When organizations consciously decide to use the public cloud, questions often arise about whether it is secure, integrates with existing processes, and to what extent it will be adopted.

Regardless of which cloud provider you choose, you will be introduced to the concept of a ‘Landing Zone' early on.

In this post, we aim to elaborate on the concept of building Landing Zones and how to build them with security by design.

The concept of Landing Zones

Introduction to Landing Zones

The concept of a landing zone refers to an environment, a segment, and a trust boundary, all of which are supported by a centralized platform.

Imagine you have a new project. You want to create a public, customer-facing API to retrieve information. You've decided to use the cloud to take advantage of services with more abstraction and avoid the need to maintain servers. The data for this API is stored in a database operated by another party, and there is no centralized web server to host it, at least not one that meets your modern solution requirements.

Just signing up for one of the major cloud providers won't be enough. You will still need to establish network connectivity to the private database, monitor the application and management plane operations, and learn how to perform Continuous Integration.

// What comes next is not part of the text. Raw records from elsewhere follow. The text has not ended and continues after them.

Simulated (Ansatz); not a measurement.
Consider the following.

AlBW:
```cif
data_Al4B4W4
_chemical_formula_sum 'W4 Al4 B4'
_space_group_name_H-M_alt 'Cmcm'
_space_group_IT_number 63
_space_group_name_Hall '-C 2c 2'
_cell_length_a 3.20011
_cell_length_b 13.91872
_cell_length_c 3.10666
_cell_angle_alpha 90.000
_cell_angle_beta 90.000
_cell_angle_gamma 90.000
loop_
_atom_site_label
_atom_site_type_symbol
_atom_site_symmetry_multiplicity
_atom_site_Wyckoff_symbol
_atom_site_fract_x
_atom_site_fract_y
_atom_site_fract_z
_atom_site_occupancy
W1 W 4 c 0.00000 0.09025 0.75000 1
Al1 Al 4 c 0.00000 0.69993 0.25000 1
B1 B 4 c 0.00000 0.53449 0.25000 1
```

This is where the landing zone concept comes in. Suppose you work for an organization that has embraced this concept. All you need is a service request and some to run an automation task to have the necessary capabilities for your application landing zone. In a Landing Zone, your application will be entirely disconnected by default. However, with mutual consent from the database owner, you can obtain the required access and start building your application securely.

Platform and capabilities

To support the concept of Landing Zones, you will need a centralized component, often referred to as the Platform. The Platform ensures the provisioning (also known as ‘Vending’) of the Landing Zones. It also hosts central capabilities, such as private and hybrid connectivity, identity, ‘Guardrails,’ monitoring, and possibly more capabilities that will reduce your time to market.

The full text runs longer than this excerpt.